Today, communications are so much better than they ever were that sometimes the man on the spot is the one man who is never allowed to take a decision; every decision is taken previously in Whitehall, and the man on the spot is merely told what to do. In the great days of our overseas missions the man on the spot was trusted to do the job which he had undertaken without being subjected to too much interference. I sometimes wonder whether our improved communications do not have their disadvantages as well as their advantages.

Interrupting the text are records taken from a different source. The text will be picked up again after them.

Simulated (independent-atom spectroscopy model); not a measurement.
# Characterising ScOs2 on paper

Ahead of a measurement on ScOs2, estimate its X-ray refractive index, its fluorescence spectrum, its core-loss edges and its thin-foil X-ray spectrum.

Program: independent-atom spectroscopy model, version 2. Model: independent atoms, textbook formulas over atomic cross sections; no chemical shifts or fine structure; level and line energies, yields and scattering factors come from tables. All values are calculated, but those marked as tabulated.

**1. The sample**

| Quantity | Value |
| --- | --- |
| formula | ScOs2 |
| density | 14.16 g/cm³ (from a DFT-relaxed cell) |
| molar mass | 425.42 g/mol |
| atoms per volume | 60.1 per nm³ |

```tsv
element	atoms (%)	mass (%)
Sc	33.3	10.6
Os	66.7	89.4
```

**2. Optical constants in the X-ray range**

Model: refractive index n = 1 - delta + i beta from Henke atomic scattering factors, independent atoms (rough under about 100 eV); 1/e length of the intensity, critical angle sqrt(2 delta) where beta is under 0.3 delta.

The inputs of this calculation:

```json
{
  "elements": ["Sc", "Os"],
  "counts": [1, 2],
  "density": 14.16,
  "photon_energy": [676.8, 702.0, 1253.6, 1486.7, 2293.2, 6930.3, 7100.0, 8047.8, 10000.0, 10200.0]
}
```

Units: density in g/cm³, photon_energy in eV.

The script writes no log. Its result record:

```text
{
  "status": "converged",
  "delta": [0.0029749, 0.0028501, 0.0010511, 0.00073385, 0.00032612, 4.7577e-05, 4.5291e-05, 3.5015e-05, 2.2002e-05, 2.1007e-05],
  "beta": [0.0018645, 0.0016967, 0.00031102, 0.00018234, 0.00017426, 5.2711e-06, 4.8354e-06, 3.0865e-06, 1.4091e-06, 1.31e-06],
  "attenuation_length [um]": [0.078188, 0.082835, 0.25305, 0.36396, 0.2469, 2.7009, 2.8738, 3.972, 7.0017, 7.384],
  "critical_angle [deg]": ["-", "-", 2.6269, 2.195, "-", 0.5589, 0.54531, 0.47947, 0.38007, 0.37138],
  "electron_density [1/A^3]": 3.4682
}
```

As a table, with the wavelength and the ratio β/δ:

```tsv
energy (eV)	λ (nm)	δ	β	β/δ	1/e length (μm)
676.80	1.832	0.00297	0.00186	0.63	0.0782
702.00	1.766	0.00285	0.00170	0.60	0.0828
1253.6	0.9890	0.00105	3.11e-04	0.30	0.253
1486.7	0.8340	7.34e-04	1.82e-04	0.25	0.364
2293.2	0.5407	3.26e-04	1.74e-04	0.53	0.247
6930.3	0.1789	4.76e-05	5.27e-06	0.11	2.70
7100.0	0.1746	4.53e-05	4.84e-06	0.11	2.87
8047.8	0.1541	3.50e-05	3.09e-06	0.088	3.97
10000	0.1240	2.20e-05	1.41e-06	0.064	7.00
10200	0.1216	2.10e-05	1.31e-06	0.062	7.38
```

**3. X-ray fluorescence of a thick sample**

One would have thought that because communications are so much better it would be less necessary rather than more necessary to grant these extra privileges. Yet we find that the opposite is happening. Privileges are being increased even now, although the Bill, and the Convention, to some extent, show that what this country has been providing by way of privileges was more than is now required as the basic minimum in the Convention. Perhaps it is a good thing that we are having to take away some of these privileges. Paragraph 4 of Article 27, and Article 36 of the Convention, dealing with Customs duties exemption, ought nevertheless still to retain to our authorities a sufficient right at least to open and inspect the diplomatic bag if they wish to when they are given information which may reasonably lead them to suppose that things are coming in which should not be coming in in it. Even if what comes in in the diplomatic bag may not have to pay duty, although it is dutiable, the bag can nevertheless be opened and inspected.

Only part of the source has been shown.